We know that $\sum_{i=1}^{n}i=\frac{n(n+1)}{2}$, $\sum_{i=1}^{n}\frac{1}{i}=\psi_{0} (n+1)-\psi_{0} (1)$, where $\psi_{0}(x)$ is the digamma function.

My problem is,

(1).Is there a transformation such that it maps
$x \to \frac{x(x+1)}{2}$ and $\frac{1}{x} \to \psi_{0}(x+1)$, and map a smooth $f(x)$ into another smooth function $g(x)$, such that $g(x)-g(x-1)=f(x)$ ? When I mention transformation, I mean an operator or algorithm for me to get $g(x)$ from $f(x)$.

(2). Surely $g(x)$ if exists, it is not unique because $g(x)+C$ also satisfy the condition. Let's take $g(x)+C$ and $g(x)$ as the same case. Is there another smooth $h(x)\not = g(x)+C$ satisfying this condition?
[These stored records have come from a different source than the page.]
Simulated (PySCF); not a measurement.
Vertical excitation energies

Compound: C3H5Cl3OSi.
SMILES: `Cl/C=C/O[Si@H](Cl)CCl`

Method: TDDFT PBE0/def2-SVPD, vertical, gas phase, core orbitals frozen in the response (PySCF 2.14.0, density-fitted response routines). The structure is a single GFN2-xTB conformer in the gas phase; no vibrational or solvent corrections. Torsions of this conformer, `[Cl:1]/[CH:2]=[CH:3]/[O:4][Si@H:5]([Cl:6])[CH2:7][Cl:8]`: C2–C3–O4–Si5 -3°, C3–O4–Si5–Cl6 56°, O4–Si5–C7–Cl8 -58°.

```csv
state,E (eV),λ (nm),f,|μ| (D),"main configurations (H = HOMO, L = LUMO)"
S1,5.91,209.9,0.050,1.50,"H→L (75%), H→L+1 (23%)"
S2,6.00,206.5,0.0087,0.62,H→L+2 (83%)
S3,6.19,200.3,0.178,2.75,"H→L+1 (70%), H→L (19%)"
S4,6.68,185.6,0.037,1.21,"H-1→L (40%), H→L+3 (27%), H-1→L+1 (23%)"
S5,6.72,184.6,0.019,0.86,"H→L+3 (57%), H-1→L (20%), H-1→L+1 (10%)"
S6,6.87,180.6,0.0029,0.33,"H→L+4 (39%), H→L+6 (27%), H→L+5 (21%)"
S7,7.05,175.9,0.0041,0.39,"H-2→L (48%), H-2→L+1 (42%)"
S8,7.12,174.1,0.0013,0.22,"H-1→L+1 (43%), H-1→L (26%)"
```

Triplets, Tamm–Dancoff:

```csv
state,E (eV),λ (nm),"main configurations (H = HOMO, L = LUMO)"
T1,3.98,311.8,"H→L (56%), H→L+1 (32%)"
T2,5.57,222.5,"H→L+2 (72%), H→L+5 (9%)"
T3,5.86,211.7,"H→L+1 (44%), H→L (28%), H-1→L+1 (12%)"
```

The problem came when I tried to evaluate $\sum_{i=1}^{n} \sqrt{i}$, I'd like to represent it by integral form. Thanks for attention!

Answer

You can use the zeta function and the Hurwitz zeta function to write your sum. As a more general case of your summation, we can have the following representation

$$\sum_{i=1}^{n} i^s = \sum_{i=1}^{\infty}i^s - \sum_{i=0}^{\infty}(i+n+1)^s = \zeta(-s) - \zeta(-s, n+1)\,.$$
Now, substituting $s= -\frac{1}{2}$ in the above identity yields

$$\sum_{1}^{n} i^{\frac{1}{2}} = \zeta\left(-\frac{1}{2}\right) - \zeta\left(-\frac{1}{2}, n+1\right) \,.$$

See convergence issues of the zeta function and the Hurwitz zeta function.